Galileo, 1995, Page 2

Paul Geissler

Galileo flew past the Earth, and then it went to Venus, and it flew past the Earth, and then finally had enough speed to make it to Jupiter. On the way it made the very first-ever close flyby of an asteroid. This was a huge thing. Nobody had ever seen one up close before. As far as anybody had ever seen, they were single points of light in a telescope. We had no idea what we were going to find.

Because of the low telemetry rate, we had to send back little pieces of pictures to decide whether we wanted to send back the whole thing. We called these pieces of pictures “jail bars” because that’s just what they looked like. One of the early pictures of Asteroid Ida was these jail bars—with several of them, you could kind of make out the shape of the asteroid.

In one of the jail bars, way up above the asteroid, there was a little blip there. It was way to big too be an artifact; there wasn’t anything in the field of view. There had to be something else there apart from this asteroid.

William Merline

It turned out that one of those jail bars went right through the satellite. Of course we actually were looking for satellites in these images, but I don’t think anybody really expected to find any. It was clear it was a satellite because it had the same kind of shading that the asteroid had: It was bright on one side and darker on the other. That was pretty spectacular.

Paul Geissler

At the time we weren’t sure if we’d really discovered a moon of an asteroid, and we didn’t even know if such a thing could happen. We can’t even contain our excitement. It turns out within a couple of days one of the other instruments, the infrared imaging spectrometer, actually had detected the same thing. So with two different instruments we were damn sure there was something there. But we didn’t actually go public with it until there was a real press release from NASA.

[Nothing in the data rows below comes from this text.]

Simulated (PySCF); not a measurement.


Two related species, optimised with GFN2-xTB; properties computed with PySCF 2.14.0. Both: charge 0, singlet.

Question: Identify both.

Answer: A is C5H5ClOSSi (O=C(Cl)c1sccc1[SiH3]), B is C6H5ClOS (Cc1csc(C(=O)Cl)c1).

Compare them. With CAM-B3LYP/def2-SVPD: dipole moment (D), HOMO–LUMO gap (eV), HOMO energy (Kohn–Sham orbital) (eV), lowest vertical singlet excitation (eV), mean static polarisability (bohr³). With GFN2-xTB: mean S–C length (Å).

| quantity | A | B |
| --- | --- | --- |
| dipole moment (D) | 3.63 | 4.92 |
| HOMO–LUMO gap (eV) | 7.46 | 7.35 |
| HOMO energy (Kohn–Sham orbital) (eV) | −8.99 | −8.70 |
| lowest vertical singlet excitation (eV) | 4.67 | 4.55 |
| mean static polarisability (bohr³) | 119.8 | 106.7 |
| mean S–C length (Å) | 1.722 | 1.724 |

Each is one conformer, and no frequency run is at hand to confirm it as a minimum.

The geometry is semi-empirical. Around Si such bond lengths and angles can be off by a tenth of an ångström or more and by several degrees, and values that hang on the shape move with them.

In the meantime, we would see each other at science conferences. I made this beautiful color picture of Ida and the moon, Dactyl, and we’d make sure no one else was looking and I’d show them this picture. It was a great conspiracy for a little while, anyway.

Some pictures came down late on Friday. I was still there. This was a pair of images taken as Galileo was moving past the asteroid, and as the asteroid was rotating. So you’ve got two different perspectives, but pretty similar lighting. And they were a wonderful stereo pair. It was the first time anyone on this whole planet had ever seen an asteroid in 3-D. You could make out the blocks on the surface and little landslides and things like that.

I print these out—by now it’s like eight o’clock on a Friday—and I bring them home. I grab the stereoscope and bring that home, and I set it up and I pull out my chair. For that entire weekend, every kid that came to the door, the postman, anyone who was wandering by, I would drag them in and say, “Hey, you’ve got to see this!” I would tell them, “You’re the eighth human being to ever see that.” It was just a big kick to have that privilege. 

William Merline

We made the only actual images of the comet Shoemaker-Levy 9 impacting into Jupiter, because the spacecraft was in position where you could see the direct impacts, which you couldn’t see from Earth. It was pretty spectacular. Of course, we saw it from the Earth in all kinds of different data before we saw it in the Galilean images, because it took a while to bring the images back. But the images we saw from Earth were just plumes coming over the horizon on Jupiter. Once Jupiter rotated you could see the impact spots, but you couldn’t really see the direct impacts.

We made a plan for the Galilean imaging that tried to cover a lot of different scenarios as far as what the brightness might be of the direct explosions. When we finally got the images down, they were really stunning images. It was pretty spectacular to see them, first of all, but also to actually come up with a plan that allowed us to see them.